JD Vance's Campaign Plane Is Being Used for Migrant Deportation Flights
In its former life, the charter plane with the tail No. N917XA went by the moniker Trump Force Two.
The ubiquitous red, white and blue livery logged thousands of miles last year as the campaign plane of JD Vance, who was elected as President Trump's vice president in November.
But that plane — the same one the campaign offered rides on to entice donors to give money — is now carrying out a much different and clandestine kind of task for the Trump administration.
The Boeing 737 has been chartered more than a dozen times this year by the federal government to deport migrants to several Central American countries, according to public aviation logs and a group that tracks the flights.
The Trump-Vance campaign rode to victory in part on its vow to undertake the largest deportation push in American history. The Trump administration has since expanded the range of people who can be targeted for removal, sped up the deportation process for others and, in some cases, tightened the rules for legal immigrants.

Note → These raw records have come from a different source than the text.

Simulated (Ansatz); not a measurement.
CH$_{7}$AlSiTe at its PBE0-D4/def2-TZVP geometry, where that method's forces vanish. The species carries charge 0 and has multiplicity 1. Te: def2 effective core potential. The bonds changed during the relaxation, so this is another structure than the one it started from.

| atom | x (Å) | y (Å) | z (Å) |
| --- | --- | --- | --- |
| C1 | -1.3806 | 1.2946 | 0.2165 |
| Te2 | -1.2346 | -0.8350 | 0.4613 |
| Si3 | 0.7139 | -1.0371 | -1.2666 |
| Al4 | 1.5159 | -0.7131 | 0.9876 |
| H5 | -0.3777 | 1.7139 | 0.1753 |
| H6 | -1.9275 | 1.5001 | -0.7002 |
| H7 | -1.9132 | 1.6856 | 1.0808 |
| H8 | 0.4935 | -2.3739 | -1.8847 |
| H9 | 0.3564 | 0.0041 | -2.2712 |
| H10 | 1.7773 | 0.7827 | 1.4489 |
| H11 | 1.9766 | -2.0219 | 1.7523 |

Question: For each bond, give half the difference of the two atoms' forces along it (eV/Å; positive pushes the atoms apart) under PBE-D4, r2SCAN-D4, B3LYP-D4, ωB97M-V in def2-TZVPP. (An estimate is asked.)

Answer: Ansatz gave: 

In 2018, during President Trump's first term, the plane was used for at least three deportation flights that took about 360 migrants to El Salvador and Guatemala, according to the Center for Human Rights at the University of Washington. The center obtained the data through a public records request.
A fourth flight, chartered by U.S. Immigration and Customs Enforcement as part of what is known as its ICE Air program, was used to transfer about 144 migrants between detention centers in the United States.